CENTRAL TENDENCY 

  I.  Measures of central tendency summarize a distribution by describing a typical 
      or average score.
        A.  Measures of central tendency are efficient, describing an entire 
            distribution with a single value or score.
        B.  In numerical distributions, measures of central tendency describe where 
            on a number line the distribution is located and can give some idea of 
            the general shape of the distribution.
 II.  Measures of central tendency.
        A.  The mode.                                                 
              1.  The mode is simply the most commonly occurring value or score.                                           
              2.  Distributions may have more than one mode.
              3.  The mode may be determined for variables measured at any level.
        B.  The median.
              1.  The median is the score or value in a distribution at which 1/2 of 
                  the observations fall below it and 1/2 fall above it.  It is the 
                  mid-point of a distribution.
              2.  The median can be calculated for variables measured at the ordinal 
                  or interval level.  However, unless an ordinal variable 7 or more 
                  attributes, the median is usually not meaningful and is seldom 
                  used.
              3.  Determining the median.

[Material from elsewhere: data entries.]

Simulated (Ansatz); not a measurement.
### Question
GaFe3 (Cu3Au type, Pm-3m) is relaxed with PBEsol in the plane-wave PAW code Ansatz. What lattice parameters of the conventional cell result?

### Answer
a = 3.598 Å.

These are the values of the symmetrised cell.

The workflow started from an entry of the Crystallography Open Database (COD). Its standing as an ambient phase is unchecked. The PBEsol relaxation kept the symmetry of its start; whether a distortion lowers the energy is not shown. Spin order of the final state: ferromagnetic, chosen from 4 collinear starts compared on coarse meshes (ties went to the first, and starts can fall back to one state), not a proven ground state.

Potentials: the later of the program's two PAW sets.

                    a.  Order and number the observations in the distribution from 
                        high to low. 
                    b.  If the total number of observations in the distribution is 
                        an odd number, add 1 to the total number of observations and 
                        divide the result by 2.  The value of the observation with 
                        that number is the median.
                    c.  If the total number of observations in the distribution is 
                        an even number, divide the total number of observations by 2, 
                        add the value of the observation with that number to the 
                        value of the next observation then divide by 2.  The result 
                        is the median.  
                    d.  The median can be a fractional value even if all the 
                        observations in the data set are whole numbers.
        C.  The mean.
              1.  The mean is the sum of all observations in a distribution divided 
                  by the total number ofobservations.  It is the average score.
              2.  Technically, the mean is only appropriate for continuous numerical 
                  variables, however, it is frequently used with discrete numerical 
                  variables as well.  In fact, it is sometimes calculated for ordinal 
                  data, although this is not as widely accepted.
              3.  The mean is calculated by adding all the observations in a data set 
                  together, then dividing by the total number of observations.
              4.  While the mean is usually considered the best measure of central 
                  tendency for numerical variables, the median, and the mode, can be 
                  informative.  In some cases, they may even be better measures than 
                  the mean.
                    a.  Skewed distributions.
                    b.  Bimodal distributions.

III.  Reporting measures of central tendency.
        A.  When reporting central tendency, generally, you report the measure that 
            uses as much of the available information as possible.  This means report 
            the mean for numerical variables, report the median for ordinal variables, 
            and report the mode for nominal variables.
        B.  However, there are exceptions.
              1.  If a numerical distribution is highly skewed, the median should be 
                  reported in addition to or instead of the mean.
              2.  If a numerical distribution is bimodal, the modes should be reported 
                  in addtion to or instead of the mean.
              3.  For variables with three or fewer attributes, report the mode 
                  regardless of level of measurement.